Legendary prank, divine retribution?

By Chris Lydgate ’90 | December 1, 2009

For sheer chutzpah, few chapters of Reed folklore rival the infamous Half-Time Crucifixion. Sometime in the early ’60s, so the legend goes, the Reed football team played a series of games against a local Christian college whose cheerleading squad mocked Reed with chants such as, “Beat those beatniks!” As the season wore on, these taunts gnawed at the restraint of the usually implacable Reed fans. One day, a ragtag band of Reed “cheerleaders” retaliated with a half-time reënactment of Jesus’ procession to Golgotha, complete with an enormous wooden cross lugged through the goalposts. Tradition has it that Reed triumphed on the field but was forever banished from the league.

Until now, details of this episode were fragmentary at best, but new information has recently come to light courtesy of professor emeritus and football coach Jack B. Scrivens of the physical education department, who served at Reed for 38 years, from 1961 to 1999, and who observed the proceedings from the sidelines.

According to Coach Scrivens, the episode took place on October 12, 1962, at the old Reed football field, which is now occupied by the tennis courts. It was a gorgeous Friday afternoon, and the Reed squad was playing a six-man football game against Columbian Christian College (sadly no longer with us).

By halftime, Reed was trailing 0–7. Scrivens was huddling with his team, going over strategy for the second half, when he noticed a commotion coming from the woods across what is now Botsford Drive.

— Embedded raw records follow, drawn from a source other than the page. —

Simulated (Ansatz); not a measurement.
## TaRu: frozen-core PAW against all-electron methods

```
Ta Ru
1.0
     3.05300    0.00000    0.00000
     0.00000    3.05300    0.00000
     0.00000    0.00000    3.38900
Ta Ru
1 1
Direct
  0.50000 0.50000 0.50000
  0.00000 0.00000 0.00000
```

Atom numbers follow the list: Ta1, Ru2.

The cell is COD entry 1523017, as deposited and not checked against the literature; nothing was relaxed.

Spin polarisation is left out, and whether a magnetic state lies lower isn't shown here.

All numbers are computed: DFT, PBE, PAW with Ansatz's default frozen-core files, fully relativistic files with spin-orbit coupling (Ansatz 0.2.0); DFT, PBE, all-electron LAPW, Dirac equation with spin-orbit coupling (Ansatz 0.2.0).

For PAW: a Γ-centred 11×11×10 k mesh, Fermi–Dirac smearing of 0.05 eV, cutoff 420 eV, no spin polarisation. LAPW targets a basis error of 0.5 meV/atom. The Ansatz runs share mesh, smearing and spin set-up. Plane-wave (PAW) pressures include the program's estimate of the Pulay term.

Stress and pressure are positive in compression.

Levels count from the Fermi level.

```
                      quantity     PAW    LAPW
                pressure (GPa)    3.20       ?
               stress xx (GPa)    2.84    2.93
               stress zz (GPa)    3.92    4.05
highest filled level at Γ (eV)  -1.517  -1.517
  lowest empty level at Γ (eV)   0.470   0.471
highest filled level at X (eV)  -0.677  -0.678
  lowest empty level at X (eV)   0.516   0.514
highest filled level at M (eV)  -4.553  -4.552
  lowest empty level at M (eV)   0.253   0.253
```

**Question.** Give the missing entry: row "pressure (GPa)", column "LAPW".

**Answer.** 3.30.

“There was a Reed student riding his motorcycle and a female student sitting on the back, clanging together two garbage lids,” Scrivens recalls. Behind them came a procession of roughly 20 students, one of whom sported a wreath around his head and dragged an enormous wooden cross over his shoulder while the rest sang “Onward Christian Soldiers,” as they marched down the field.

The visitors were thunderstruck—“stunned” is the word Scrivens prefers. “I felt really bad about what had happened,” he says. “But it sure didn’t bother our team.” In fact, Reed surged from behind to score a dramatic upset, thumping Columbia 19–7. Impish irreverence, it seemed, had triumphed over pom-pom piety.

Or had it? After the game, as he was collecting equipment from the field, Scrivens noticed a strange red glow in the sky over the golf course. A fierce wind came up from the south, scattering leaves and blowing towels around. In the locker room, one of his players came up to him and said, “Hey, Coach, maybe we shouldn’t have beaten the Christians so bad, because I think the wrath of God is coming down on us.”

At first, Scrivens chuckled. “Then I saw the tops of the fir trees breaking off,” he says, “And I knew it was going to be bad.”

Soon a howling storm tore through campus, knocking down power lines and snapping trees in half. The gale shattered the skylight in Eliot Hall and tore giant chunks of copper from the chattering roof, threatening to ruin thousands of books shelved in the mathematics library on the fourth floor. Scrivens and fellow coach Jerry Barta anchored a human chain to pass books from hand to hand down to the relative safety of the faculty lounge. Rooms on the exposed southern sides of the dorms had to be evacuated. A tree fell on Sisson, smashing a balcony and shattering a dorm room window; another destroyed the president’s garage (fortunately, injuries were minimal). Students studied by candlelight in commons. When he finally headed home, Scrivens couldn’t drive his car off campus because every road was blocked by downed trees.

The meteorological event known to posterity as the Columbus Day Storm is generally reckoned to be the most powerful extratropical cyclone to hit the United States in the 20th century. With peak gusts of 100 miles per hour, it rampaged through California, Oregon, Washington, and British Columbia, killing 23 people, destroying 84 homes, severely damaging 5,000 more, and wreaking overall havoc estimated at $170 million.

Divine retribution? Hard to say. As far as earthly forgiveness goes, however, Columbia continued to play football with Reed and Concordia College, the only other local college that fielded a six-man team, until 1965, when interest appears to have waned. “Reed was not kicked out of the football league,” Scrivens says. “Actually, there wasn’t a football league. Just three schools who enjoyed playing the six-man football game.”